Sharing two hearts ― a man’s perspective on moving

by Susan Miller

As some of you may know, I was married for 45 years before Bill’s death. We weathered 14 moves, along with major life transitions, and huge personal changes that come with uprooting and relocating a marriage, children, home, lifestyle, and relationships.

I asked Bill some years ago to share some of his thoughts, fears, and feelings during our difficult years of moving. My hope was that women would gain greater insight into what men go through during the transition of a move and how to best encourage and love their husband.

I know his words are just as impactful today as they were then.

If I had known what was going on in Bill’s head and heart at the time, I would have worked harder (and prayed more) at bridging the gap between us.

God has once again reminded me of His grace by allowing Bill to see me through eyes of love and a heart of forgiveness for all the times I failed to be loving and forgiving towards him. I am amazed and humbled to know that anything I said, or conveyed through my actions during those years, had such an effect on him.

Bill wrote:

Looking back at the many times we moved, I recognize my feelings of anxiety, fear, frustration, loneliness, and isolation. Doubt would flood my mind. Fear would creep into my day. Susan and I were disconnected by miles and emotions and I wondered if we would ever reconnect.

I often thought that I had made a terrible mistake by moving my family so often ― why did I agree to take this promotion and uproot my family? Will I succeed? Do I have what it takes? Why am I even doing this? What will I do if the job doesn’t work out?

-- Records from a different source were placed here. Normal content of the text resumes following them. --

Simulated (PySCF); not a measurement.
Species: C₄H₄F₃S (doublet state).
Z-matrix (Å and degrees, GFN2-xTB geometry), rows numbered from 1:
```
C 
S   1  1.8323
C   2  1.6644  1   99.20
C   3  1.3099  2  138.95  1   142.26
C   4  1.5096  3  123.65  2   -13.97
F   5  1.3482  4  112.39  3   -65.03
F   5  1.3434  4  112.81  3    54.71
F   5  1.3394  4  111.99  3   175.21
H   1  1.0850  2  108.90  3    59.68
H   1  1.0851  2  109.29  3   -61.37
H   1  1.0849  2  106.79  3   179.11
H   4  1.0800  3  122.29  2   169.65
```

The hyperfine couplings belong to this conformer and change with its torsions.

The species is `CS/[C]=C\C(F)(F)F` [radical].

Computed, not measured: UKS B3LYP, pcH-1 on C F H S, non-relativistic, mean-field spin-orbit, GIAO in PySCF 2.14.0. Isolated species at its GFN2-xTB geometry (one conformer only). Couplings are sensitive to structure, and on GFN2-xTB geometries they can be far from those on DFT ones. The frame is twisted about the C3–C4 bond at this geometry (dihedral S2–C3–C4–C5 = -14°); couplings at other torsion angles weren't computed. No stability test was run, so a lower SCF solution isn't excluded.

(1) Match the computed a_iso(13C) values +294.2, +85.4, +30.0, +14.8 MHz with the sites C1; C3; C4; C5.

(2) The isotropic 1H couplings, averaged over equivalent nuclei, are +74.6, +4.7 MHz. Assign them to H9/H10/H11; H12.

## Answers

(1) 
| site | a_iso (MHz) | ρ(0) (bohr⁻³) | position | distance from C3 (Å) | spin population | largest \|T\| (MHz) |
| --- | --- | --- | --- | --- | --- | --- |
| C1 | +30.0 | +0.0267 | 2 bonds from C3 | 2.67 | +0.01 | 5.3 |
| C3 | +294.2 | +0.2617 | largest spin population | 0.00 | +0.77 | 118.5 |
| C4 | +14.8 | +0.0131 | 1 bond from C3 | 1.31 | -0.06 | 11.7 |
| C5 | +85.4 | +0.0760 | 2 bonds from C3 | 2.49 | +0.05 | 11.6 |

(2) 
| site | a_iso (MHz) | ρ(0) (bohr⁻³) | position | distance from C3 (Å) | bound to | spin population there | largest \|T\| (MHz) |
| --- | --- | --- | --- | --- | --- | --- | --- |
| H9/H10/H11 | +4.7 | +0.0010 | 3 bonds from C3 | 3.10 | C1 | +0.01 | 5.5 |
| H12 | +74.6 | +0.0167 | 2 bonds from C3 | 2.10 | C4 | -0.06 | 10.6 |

My new job always seemed to start before our family moved. I wondered when we would all be together again and questioned why our house had not sold. I felt the loneliness and emptiness of spending another night alone in my hotel room, in a strange city, when everyone else at the office would go home to a family. Financially, I had to make the job and relocation work. I would tell myself that working long hours would get all the work done and put me over the top for job security.

I certainly couldn’t share all this with Susan. It would only upset her to know I had doubts and fears. She thinks I’m confident about all our moves and always excited about moving up the corporate ladder. Pretty tough stuff, and I wasn’t about to tell anyone my feelings.

If men would talk, we would tell you that we have feelings and emotions about moving too. Our thoughts come right from the core of a man. These thoughts address our worth, our ability to provide for, and protect, our family. Although I did not address feelings at the time, they were real, and drove my motivation, my emotions, and my behavior.

What I didn’t know was how to help (or fix) Susan’s emotions while treading emotional water myself. We were fighting for our own survival, gasping for air, trying to keep our heads above water.

Susan’s words of affirmation, encouragement, and the assurance of her unconditional love for me were like pom-poms cheering me on each day during those difficult times. Her sacrificial love covered me with God’s grace each day while she minimized her hurts while helping to heal mine.

I have learned over the years that the total disruption of a marriage and family routine takes its toll on every member of the family, but not as much as in the relationship between husband and wife. Isn’t it just like the enemy to drive a husband and wife apart during a time when they need each other most?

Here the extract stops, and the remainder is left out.